Evaluation is a different issue for artists creating commissioned work than for administrators running a public art program.
In my view, the administrator needs positive public feedback to politically (and financially) support the program. As artists we need feedback that help us become better artists.
It is much easier to imagine an evaluation of a whole program than to measure the value of a single artwork.
As artists we are all somewhat eccentric in our art making process. We combine research and rational thought with personal intuitions and observations in our own unique ways. We invent things that have not existed before.
Members of the public, who have not seen anything exactly like it before may love it or hate it at first sight. They may adapt to love it, or get bored over time. People who say they love the art, may never pay much attention after the first look. Others who are uncomfortable may eventually come around and gain something important.
My experience is that a large percentage of people pay very little attention to public art.
My sense is that general surveys of the public’s reaction to the artwork would tell me very little in terms of how I would go about creating my work. Of course it is essential to avoid negative reactions that would endanger the public art program that feeds us, although this is not always possible.

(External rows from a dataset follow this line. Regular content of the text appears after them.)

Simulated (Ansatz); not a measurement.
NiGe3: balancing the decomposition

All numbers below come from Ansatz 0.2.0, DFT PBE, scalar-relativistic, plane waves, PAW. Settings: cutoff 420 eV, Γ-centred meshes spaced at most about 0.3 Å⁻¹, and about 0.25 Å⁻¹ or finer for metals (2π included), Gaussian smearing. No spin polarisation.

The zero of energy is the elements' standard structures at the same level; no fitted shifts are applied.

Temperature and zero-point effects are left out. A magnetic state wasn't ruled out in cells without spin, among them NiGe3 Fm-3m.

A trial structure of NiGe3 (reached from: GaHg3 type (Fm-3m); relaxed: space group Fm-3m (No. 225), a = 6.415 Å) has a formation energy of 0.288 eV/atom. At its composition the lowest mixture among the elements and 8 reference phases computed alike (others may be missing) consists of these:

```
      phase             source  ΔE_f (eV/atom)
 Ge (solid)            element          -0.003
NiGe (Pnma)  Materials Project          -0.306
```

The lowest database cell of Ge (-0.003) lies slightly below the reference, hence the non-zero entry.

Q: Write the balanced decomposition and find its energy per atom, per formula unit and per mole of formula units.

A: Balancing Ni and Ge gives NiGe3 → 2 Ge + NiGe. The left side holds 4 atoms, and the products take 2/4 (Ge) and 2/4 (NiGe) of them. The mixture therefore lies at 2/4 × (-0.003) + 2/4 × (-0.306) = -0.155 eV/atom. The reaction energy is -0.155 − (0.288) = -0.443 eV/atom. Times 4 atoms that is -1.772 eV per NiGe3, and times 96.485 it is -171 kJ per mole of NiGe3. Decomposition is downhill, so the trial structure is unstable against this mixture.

The feedback that means the most to me and effects the way I see my work, is the occasional thoughtful response, when someone has established a relationship with the work over time and makes the effort to tell me about it.
My work is about creating opportunities for people to interact with each other and their surroundings in public. When hear these reactions, I carry these observations over to the next project. A few in-depth responses mean a lot more to me than tabulated surveys.